Hacker News new | comments | show | ask | jobs | submit login
Show HN: Raw Image Storage for photographers using S3 and Glacier (picnib.com)
44 points by jjbohn on Aug 8, 2013 | hide | past | web | favorite | 49 comments

Couple of things...

First, I really dig the "Made with ♥ in Nashville, TN" footer. Way to have some pride. People need to pimp their non-SV residences more.

Second, I've been mulling over doing something like this. Since you're doing it already, please steal my idea. Make a connector for LightRoom and make it stupid simple to link a RAW with exported JPEGs.
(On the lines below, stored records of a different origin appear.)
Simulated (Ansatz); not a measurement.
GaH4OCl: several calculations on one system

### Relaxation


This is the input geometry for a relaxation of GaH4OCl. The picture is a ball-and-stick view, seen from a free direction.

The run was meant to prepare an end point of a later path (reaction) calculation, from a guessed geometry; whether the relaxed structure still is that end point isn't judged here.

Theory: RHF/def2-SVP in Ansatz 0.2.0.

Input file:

If you're looking for Lightroom integration, mosaic (http://mosaicarchive.com) provides an almost identical service and already has a plugin.

But was mosaic made with love in Nashville? ;-)

I do IT support for a few working architectural photographers. Over the years I've thought about this too (at least, I've worked the numbers a few times). It's hard to make it work; they need a minimum of 8TB of storage for existing material, then growth by about 2.5TB yearly (to date, but most are about to start time-lapse video). Though, your cold storage approach is intriguing.

Napkin calculations:

  0.04  /GB * 1000 = 40.00 /month (curr) =  480.00/yr
            * 2000 =                     =  960.00/yr
            * 3000 =                     = 1440.00/yr

  0.004 /GB * 8000 = 32.00 /month (cold) =  344.00/yr + 48.00/yr/TB
                                                      + 100.00/yr/2TB
                                                      + 175.00/yr/3.5TB

  1 shoot = 25GB (stills only) or 50GB w a 30 sec TL (add 25GB)

  ~100 shoots /yr ==> 2.5TB/yr @ 25GB, 5TB/yr @ 50GB

[Aside, that's 5-12 mins to upload (25Mbp/s - 10Mbp/s, only 3 mins @ 50Mbp/s). So consider additional internet cost.]

Without frequently juggling current to cold, or doing yearly compounding calculations, I'd eyeball this at ~$1300/yr, with growth of $150/yr, each year.

One way to make this more attractive is to leverage the online storage to build other recurring-revenue generating services, but most photographers don't go for that type of thing. (In my experience, stock image sites, etc. are primarily the realm of hobbyists.)

You also have the trust/confidence problem. I suspect every photographer will want to maintain their own backup as well. So, they won't "save" money (even if online storage was less expensive, but I suspect it's not) because they still need to pay for local storage. Of course, for apples to apples, you need to factor in time to maintain those backups, either my hourly rate or their own; things like disk-testing, data juggling (downsizing 1TB -> 3TB drives, etc.). But again, it's still 'extra' cost, because they won't (IMO) switch to solely online storage.

A question:

Are you providing tools to allow photographers to leverage their online storage? E.g. Dropbox-like sharing with clients (even just contact sheets?), integration against online print services, store-fronts for image sales, etc.?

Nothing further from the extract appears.